This has been an odd two days in Duluth. Finally, hot (by most standards anyway), but exceedingly heavy smoke from western Canada has socked in. Yesterday was the first day that my eyes, nose and throat were burning. Starting about noon, the sun literally looked red. It remains dry, and the wind was almost literally blowing tumbleweeds down the street. Yet my home turf of upstate New York, the Champlain Valley, and Vermont is being overwhelmed with water. More on that some other day.
Yes, I am reframing a lot of assumptions based on my growing awareness that most aspects of the divine feminine manifest in the world as the opposite of the manmade constructs in place. This past week, a very tempting opportunity arose, and I have been in rather a dither over whether to pursue it. The newest incarnation of me is examining it much more closely than I might have in the past.

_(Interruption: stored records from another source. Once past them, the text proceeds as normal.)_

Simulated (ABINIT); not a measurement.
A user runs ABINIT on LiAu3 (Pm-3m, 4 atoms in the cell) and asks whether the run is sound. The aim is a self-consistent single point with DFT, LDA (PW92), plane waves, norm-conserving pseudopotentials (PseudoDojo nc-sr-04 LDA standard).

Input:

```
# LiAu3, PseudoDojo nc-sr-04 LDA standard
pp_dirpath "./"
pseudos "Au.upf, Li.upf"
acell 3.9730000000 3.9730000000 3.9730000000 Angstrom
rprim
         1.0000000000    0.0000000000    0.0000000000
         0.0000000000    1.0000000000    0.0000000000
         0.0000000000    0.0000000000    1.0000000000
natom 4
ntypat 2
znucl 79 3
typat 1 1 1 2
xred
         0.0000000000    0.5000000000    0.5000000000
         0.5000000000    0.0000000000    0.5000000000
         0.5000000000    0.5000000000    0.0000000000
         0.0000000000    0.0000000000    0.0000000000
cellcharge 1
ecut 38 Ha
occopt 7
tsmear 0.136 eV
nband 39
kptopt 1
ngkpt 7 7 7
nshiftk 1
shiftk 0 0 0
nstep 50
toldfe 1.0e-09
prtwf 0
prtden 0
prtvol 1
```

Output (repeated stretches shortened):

Those of us brought up Christian may have said the words of the Lord's Prayer thousands of times: "Lead us not into temptation". We were imploring God to keep "sin" far from us (although it is rather interesting that this particular wording seems to imply that it is God himself doing the tempting!) When major male spiritual figures have been faced with temptation, it seems to have come in the form of earthly power, sex, addictions, money, violence, and so forth -- and I suppose, speaking only for myself, that when I said the Lord's Prayer as a young woman, those were the kinds of sins I assumed might eventually tempt me too, even though now, late in life, I can't say they ever have.
So I'm now wondering if the "temptations" that face women are generally far more subtle, and contrary. I'm wondering if we are sometimes "tempted" to keep reaching for the good outside ourself, not believing it isn't in us already.
This week, I learned about an event that, on first glance, I dearly wish to attend. It will be taking place far from Minnesota, and yet I wasn't daunted by that any more than I have been many times over the years, in trips to England or California, for instance. (For the moment, I'll stay quite general about this until I have made some final decisions.) Especially in the wake of having metaphorically "packed my bags" over the last month or so, my logical brain said, this is what you were packing for, Liz. Go for it!
But I held off, and I guess I am glad I did. Several layers of important pro-and-con considerations came into my consciousness, and I am in the middle of addressing them.
Ultimately, it boils down to this: this event is someone else's "dog and pony show". That certainly doesn't make it invalid. But I've reached the point where I have to ask: what is a better way to expend what little courage (and money) I have? By making last-minute arrangements to attend this thing, or by creating my own "dog and pony show"?! Will I, once again, be trying to fit into someone else's vision rather than expressing my own? Will I be reaching for love, validation and recognition that I first need to give myself?
As a woman, I am too used to being forced out of my comfort zone into participating in constructs that feel wrong for me, knowing that it might be the only way to survive in our culture. The temptation -- nay, the imperative -- to leave your core truths behind is constant. It's not some leering devil trying to lead you astray...it is friends, family, the media, the entire culture, dictating a norm and trying to pressure you into it. It is only at age 67 that I finally feel it when my inner vibration and my outer experiences match -- or don't. If they don't completely match, whenever I am making a decision large or small, may I have the courage to stay where and who I am, stay thankful, and know I am serving the divine She in my own way, however I ultimately choose to proceed. May I stay calm. May I not add to the storms around me.